Buondì.
Hopefully it’s about to rain in Bologna this Friday morning, which will supposedly bring lower temperatures for most of the rest of the day. It’s getting windy and the sky has turned grey, both excellent signs that something good is about to happen!
So I’m writing this while sitting in an armchair facing the front door, which is wide open, as are the kitchen windows, also the bedroom patio door, and the garage. The house will fill with mosquitoes (‘zanzare’, but I’ve sprayed myself, preventatively), the idea being to let the cooler air from the expected storm infuse the whole house, which is made of brick, wooden beams and those red ceramic roof tiles, and so has heated up like an oven over the last month or so.
There!
An elderly neighbour has just walked past my open front door, arm in arm with her ‘badante’, both carrying umbrellas. The rain must be beginning. “Che bello, che bello!” she’s saying.
Anyway back to the clubhouse, my home from home, where it never gets too humid. One morning job there is to review any comments which members have posted overnight.
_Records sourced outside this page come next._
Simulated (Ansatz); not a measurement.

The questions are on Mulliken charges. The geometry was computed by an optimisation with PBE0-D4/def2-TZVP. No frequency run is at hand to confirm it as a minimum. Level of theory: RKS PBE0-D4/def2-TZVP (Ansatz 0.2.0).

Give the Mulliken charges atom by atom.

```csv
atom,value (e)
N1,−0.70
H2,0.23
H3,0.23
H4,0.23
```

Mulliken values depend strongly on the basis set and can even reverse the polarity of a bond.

Mark, in the Mini-Book Club for ‘I promessi sposi’, wrote to let us know that he’d FINISHED the eight-hundred page monster that is our summer reading project:
L’ho finito. Ho voluto trovare i destini dei personaggi dopo leggendo i primi trecento pagine. Grazie mille per il suo consiglio Daniel.
Super well-done to him! I’m only about an eighth of a way through, by comparison, having stalled a couple of weeks back when I was busy with the Summer Sale.
And in amongst all the spam, I found this, in reply to Wednesday’s article, from Lynne F:
I am really enjoying this history series. The very clear sound tracks are helping my listening and comprehension together with pronunciation. Then listening and reading together is improving my comprehension further. The links help to provide more detailed information for those who are interested. We have chatted before about wanting to know what happens next – well the last couple of sentences at the end of each episode certainly make me want to read on. I hope the French lesson went ok.
We don’t get a lot of (genuine) comments, so it wasn’t hard to pick those two out, but there is a theme linking them.
Mark kept reading because he wanted to know what became of the characters in Manzoni’s epic tale (“Ho voluto trovare i destini dei personaggi”), while Lynne enjoys the fact that the articles in the history series spark her curiosity, episode after episode.
Stories and series can be motivating for precisely that reason. The success of the soap operas I wasted years of my life watching as a youth, and today’s Netflix that my family idles away their spare time on, is built on ensuring that viewers care enough to keep watching.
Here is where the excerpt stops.